What is groundwater flooding

​Groundwater flooding occurs when the natural underground drainage system cannot drain rainfall away quick enough, causing the water table to rise above the ground surface. It can pose a significant flood hazard for many rural communities and its increased frequency in recent years highlights the need for further research.

Groundwater flooding in Ireland occurs mainly on the limestone lowlands to the west of the Shannon. The prevalence of groundwater flooding in the western counties is fundamentally linked to bedrock geology. The limestone bedrock in these areas has been dissolved over time in a process known as karstification, creating a subterranean network of water-bearing fractures and conduits. Surface drainage systems are frequently absent within well-developed karst landscapes. Instead, the groundwater flow system acts as the main drainage mechanism for the region.


 

While the fractures, conduits and caves within the bedrock can be large in size individually they make up an extremely small proportion of the bedrock, typically less than 1% volumetrically. The rest of the limestone bedrock is effectively impermeable, and so there is very little room within the groundwater system to store excess recharge. The vast majority of Irish limestones are also relatively low-lying, with the water table within a few metres of the ground surface. This combination of low storage and shallow depth to groundwater renders Irish karst lowlands particularly susceptible to groundwater flooding.

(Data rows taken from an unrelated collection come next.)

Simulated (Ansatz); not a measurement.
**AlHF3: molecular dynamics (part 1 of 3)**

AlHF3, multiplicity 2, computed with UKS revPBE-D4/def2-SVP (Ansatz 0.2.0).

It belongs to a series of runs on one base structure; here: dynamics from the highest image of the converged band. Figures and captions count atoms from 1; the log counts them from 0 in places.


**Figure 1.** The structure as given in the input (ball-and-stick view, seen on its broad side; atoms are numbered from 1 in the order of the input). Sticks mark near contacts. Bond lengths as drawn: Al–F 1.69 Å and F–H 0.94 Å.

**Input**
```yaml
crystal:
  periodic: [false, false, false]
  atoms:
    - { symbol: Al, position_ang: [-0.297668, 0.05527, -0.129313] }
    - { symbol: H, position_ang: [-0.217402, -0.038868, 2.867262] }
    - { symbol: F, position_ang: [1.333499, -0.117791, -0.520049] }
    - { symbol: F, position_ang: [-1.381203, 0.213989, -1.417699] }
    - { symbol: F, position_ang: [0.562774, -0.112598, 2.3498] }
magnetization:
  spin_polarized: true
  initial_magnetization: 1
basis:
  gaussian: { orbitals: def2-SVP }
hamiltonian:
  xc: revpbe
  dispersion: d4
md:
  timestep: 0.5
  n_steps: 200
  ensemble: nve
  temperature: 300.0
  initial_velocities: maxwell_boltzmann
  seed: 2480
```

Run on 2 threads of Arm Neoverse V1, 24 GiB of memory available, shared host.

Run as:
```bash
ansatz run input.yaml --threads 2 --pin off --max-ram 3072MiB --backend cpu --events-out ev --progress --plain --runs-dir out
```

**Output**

Groundwater flood risk management poses a unique set of technical and environmental problems that differentiate it from other flood forms (e.g. rivers, coastal). Groundwater flooding in Ireland does not typically occur after the short, intense storms which cause flooding in smaller stream and river catchments. Instead, it is this accumulation of rainfall over a period of weeks or months that determines groundwater flood severity and duration. During prolonged rainfall, the groundwater system is unable to drain recharge quickly causing surface flooding in low-lying topographic depressions (turloughs).


 

Turloughs represent the principal form of extensive, recurrent groundwater flooding in Ireland. They are temporary lakes which ordinarily flood on an annual basis due to winter rainfall and groundwater levels. They vary in size from less than 1 ha to over 250 ha, typically fill each winter due to increased rainfall and groundwater levels and then empty during the drier summer months. There are over 400 recorded examples of turloughs across the country, with the majority located in counties Roscommon, Galway, Mayo and Clare.